Stdio flush happens after destructors. A C++ destructor that writes to std::cout or printf will see its output flushed correctly because the underlying FILE* is still alive at flush time.
.eh_frame* is discarded by the basaltc linker script, so destructors must not throw exceptions out of basaltc-linked code. Throwing from a __cxa_atexit destructor that is destroying a basaltc-internal object would call terminate. (The LIBCXXABI_SILENT_TERMINATE flag in libcxxabi makes this an immediate _exit instead of an unwind attempt.)

call_fini_array

unsafe fn call_fini_array(
    start: *const unsafe extern "C" fn(),
    mut p: *const unsafe extern "C" fn(),
) {
    while p > start {
        p = p.sub(1);
        let func = core::ptr::read(p);
        func();
    }
}

Reverse iteration is the entire content of the function. There is no priority sorting at this stage because the executable’s linker script has already sorted by SORT_BY_INIT_PRIORITY when emitting .fini_array.

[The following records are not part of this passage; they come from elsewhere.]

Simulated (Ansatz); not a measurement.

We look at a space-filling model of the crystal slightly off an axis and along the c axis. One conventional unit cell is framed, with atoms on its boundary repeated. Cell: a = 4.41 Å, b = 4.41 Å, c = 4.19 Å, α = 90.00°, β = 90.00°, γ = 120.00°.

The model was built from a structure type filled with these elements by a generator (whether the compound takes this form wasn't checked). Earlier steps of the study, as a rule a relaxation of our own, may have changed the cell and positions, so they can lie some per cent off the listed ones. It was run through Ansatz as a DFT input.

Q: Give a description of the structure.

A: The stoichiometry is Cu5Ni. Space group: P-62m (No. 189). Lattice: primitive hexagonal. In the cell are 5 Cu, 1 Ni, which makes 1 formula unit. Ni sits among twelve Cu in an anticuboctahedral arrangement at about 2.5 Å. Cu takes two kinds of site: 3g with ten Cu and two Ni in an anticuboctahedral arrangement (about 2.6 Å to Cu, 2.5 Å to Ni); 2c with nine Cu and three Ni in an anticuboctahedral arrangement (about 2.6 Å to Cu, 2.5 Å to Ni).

__cxa_finalize from dlclose

pub unsafe extern "C" fn __cxa_finalize(dso_handle: *mut core::ffi::c_void) {
    ATEXIT_LOCK.lock();
    let mut i = CXA_ATEXIT_COUNT;
    while i > 0 {
        i -= 1;
        let entry = CXA_ATEXIT_FUNCS[i].assume_init_ref();
        if dso_handle.is_null() || entry.dso_handle == dso_handle {
            ATEXIT_LOCK.unlock();
            (entry.destructor)(entry.arg);
            ATEXIT_LOCK.lock();
        }
    }
    if dso_handle.is_null() {
        CXA_ATEXIT_COUNT = 0;
    }
    ATEXIT_LOCK.unlock();
}

cxa_finalize(NULL) is called from exit. cxa_finalize(dso_handle) is called from dlclose to clean up only the destructors that belong to the DSO being unloaded. Both paths use the same loop body and the same lock-release-around-call pattern.

After cxa_finalize(NULL) completes, CXA_ATEXIT_COUNT is reset to 0 to prevent the same destructors from running twice (on a hypothetical second exit call from a destructor). For cxa_finalize(dso_handle) with a non-null handle, the count is not reset — the matched destructors stay in the array because basaltc does not implement compaction. The next __cxa_finalize call will skip over them because the entry’s destructor field still points at unloaded code, but the dso_handle no longer matches anything.

This is technically a small leak (the slots stay occupied) but is acceptable in practice because the slot count is small (128) and dlclose-with-finalize is rare.

exit vs _exit vs _Exit

Function Behavior

Function	Behavior
`exit(status)`	Full teardown: atexit, `__cxa_finalize`, `.fini_array`, stdio flush, `_exit`.
`_exit(status)`	Skips all C/C++ teardown. Calls `trona_posix::posix_exit(status)` directly. Useful in fork-then-exec children that should not run the parent’s destructors.
`_Exit(status)`	C99 spelling of `_exit`. Implemented as a one-line wrapper that calls `_exit`.

exit(status)

Full teardown: atexit, __cxa_finalize, .fini_array, stdio flush, _exit.

_exit(status)

Skips all C/C++ teardown. Calls trona_posix::posix_exit(status) directly. Useful in fork-then-exec children that should not run the parent’s destructors.

_Exit(status)

C99 spelling of _exit. Implemented as a one-line wrapper that calls _exit.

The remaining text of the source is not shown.